Braden Peters, better known as Clavicular, the infamous and rather controversial internet personality known for his unconventional “looksmaxxing” techniques, was in Israel this past week.
The looksmaxxing techniques include promoting facial “bone smashing” (the practice of hitting one’s face with a hammer), proudly taking steroids, and even using crystal meth as an appetite suppressant, all in the hopes of looking his physical best.
Clavicular's visit sparks praise and backlash
Since he arrived in the Holy Land, the online streamer and influencer has sparked various reactions.
To his roughly 11 million followers, Peters is the looksmaxxing pioneer who broke his own face with a hammer in pursuit of the perfect jawline, a walking extreme, but a familiar and even beloved one.
Some Israelis have celebrated his visit on those same terms, as a sign of desperately needed support from high-profile influencers at a time when Israel is more isolated than ever.
Others argue that embracing a figure like Peters, who several months ago was sued over claims of sexual assault, battery, and fraud in Miami-Dade County, is understandably not what Israel ought to stand for.

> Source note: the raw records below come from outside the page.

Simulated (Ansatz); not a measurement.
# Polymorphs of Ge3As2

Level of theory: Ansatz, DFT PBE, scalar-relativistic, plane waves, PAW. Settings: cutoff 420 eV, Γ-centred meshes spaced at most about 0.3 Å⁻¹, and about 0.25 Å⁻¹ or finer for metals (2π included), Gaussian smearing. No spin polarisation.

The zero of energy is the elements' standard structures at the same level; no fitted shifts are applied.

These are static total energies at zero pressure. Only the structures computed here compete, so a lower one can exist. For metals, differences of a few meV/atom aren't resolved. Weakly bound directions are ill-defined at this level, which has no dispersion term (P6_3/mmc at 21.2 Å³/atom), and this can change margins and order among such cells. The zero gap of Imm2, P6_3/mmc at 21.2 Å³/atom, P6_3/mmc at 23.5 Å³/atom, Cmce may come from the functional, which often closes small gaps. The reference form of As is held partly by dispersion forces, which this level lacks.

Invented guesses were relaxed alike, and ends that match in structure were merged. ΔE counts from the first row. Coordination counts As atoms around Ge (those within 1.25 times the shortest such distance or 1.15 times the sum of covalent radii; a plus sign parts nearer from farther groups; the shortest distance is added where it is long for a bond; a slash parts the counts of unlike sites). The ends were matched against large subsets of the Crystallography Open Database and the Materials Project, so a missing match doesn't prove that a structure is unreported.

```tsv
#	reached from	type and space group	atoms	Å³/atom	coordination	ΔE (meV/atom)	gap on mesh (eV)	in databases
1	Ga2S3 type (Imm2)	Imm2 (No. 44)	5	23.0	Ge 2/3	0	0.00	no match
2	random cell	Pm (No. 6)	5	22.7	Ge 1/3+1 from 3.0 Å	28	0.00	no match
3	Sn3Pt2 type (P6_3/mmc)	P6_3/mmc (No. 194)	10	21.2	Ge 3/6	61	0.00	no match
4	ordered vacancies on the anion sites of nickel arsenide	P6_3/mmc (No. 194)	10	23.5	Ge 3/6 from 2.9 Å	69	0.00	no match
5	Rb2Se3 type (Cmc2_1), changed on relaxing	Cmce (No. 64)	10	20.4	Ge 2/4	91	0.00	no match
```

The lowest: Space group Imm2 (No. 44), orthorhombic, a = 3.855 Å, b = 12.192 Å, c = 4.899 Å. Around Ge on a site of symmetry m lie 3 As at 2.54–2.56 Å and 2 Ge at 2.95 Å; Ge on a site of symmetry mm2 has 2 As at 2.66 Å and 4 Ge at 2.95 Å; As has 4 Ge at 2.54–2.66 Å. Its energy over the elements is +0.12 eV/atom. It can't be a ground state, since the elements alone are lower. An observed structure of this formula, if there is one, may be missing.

The rebuke is loud, and it’s earned.
Peters has sung along to Kanye West’s “Heil Hitler” song, while giving a Nazi salute, in footage taken alongside neo-Nazi Nick Fuentes.
So when Shira Braun, the IDF soldier behind the Israeli military’s TikTok account, spent much of the weekend flirting with Clavicular, embracing him on camera, and showing him her personal login access to the IDF’s official accounts, the backlash came quickly.
It’s since been reported that she was reprimanded and demoted to a cook role.
Others, however, took the opposite approach entirely.
Some rolled out the welcome mat, and when it came, it came from an unlikely source.
Yossi Farro, a Chabad outreach influencer known for wrapping tefillin with celebrities and right-wing streamers alike, was among the first to bring Peters into the fold after the “Heil Hitler” clip surfaced, and he’s been heavily criticized for it.
Rabbi Shmuley Boteach, himself no stranger to controversy and eclectic causes, publicly accused Farro of committing a “chilul Hashem,” and has incessantly attacked him in recent days.
In the midst of it all, though, the visit begs the question: In a time of growing international isolation, should Israel turn away imperfect supporters, or embrace them despite their baggage?
Should Israel embrace controversial supporters?
Let me be clear: Braden “Clavicular” Peters is not a saint; far from it. He centrally represents the misogynistic online “manosphere” targeting young men through masculinity-coaching content, and puts on this macho, tough external appearance while obviously hiding the heavily insecure, predatory, and simplistic man inside.
The mere fact he’s anywhere is a sad reflection of the world today, and yet, it is just that: a reflection, not an aberration.
The case for reaching new audiences
Whatever his flaws, Peters reaches an audience, young, online, and largely disengaged from anything Israel-related; an audience that conventional hasbara simply doesn’t touch.
To them, his visit communicated something no embassy statement could: that Israel is alive, functioning, and even enjoyable to be part of.
His platform exists whether critics approve of it or not, and recognizing his moral failures doesn’t require pretending that his reach has no value.
He will be seen. His content will be consumed.
So why not showcase Israel’s exciting nightlife, its booming economy and culture, its cuisine and people, to viewers who have seen nothing but death and destruction in Gaza on their feeds daily?
To show his audience that Israel is a free and open democracy, with Arabs, Christians, and Jews all together, with normal life on the streets, is that not most certainly a valuable effort?
But beyond the practical PR argument, I don’t believe that highlighting Israel’s virtues on his stream validates his own imperfections and wrongdoing; it simply capitalizes on an already existing platform for the good.
If anything, is that not better than leaving his audience to see exclusively the garbage content he typically puts out?
Turning a space known for lies into a vehicle for something true - that, to me, is worth something. The world at large is full of darkness, full of abuse and manipulation.
Full of the same waste Peters promotes on his streams, and yet, at the heart of the muck lies the few: the good. What makes something good, what makes something worthwhile, is the refusal to look away from the dark. Instead, to run at it.
We are supposed to be a “light unto the nations.”
That doesn’t happen by only appearing in spaces we’re comfortable with.
Critics of this visit aren’t wrong that Peters is a bad messenger, but the alternative isn’t a better messenger. For most of this audience, it’s no messenger at all.
How are we supposed to be that “light” by constantly retreating? By hiding and staying out of the very spaces where the next generation is spending its time?
To say we have good but need to conceal it from the world because the venue is imperfect, I believe, is just wrong. It’s missing the point.
It is missing the bigger picture.
Zoom out of this one individual. This isn’t really about one influencer. It’s about the millions of people in his orbit who, for a moment, saw something about Israel they wouldn’t have seen anywhere else.
Why shut them out?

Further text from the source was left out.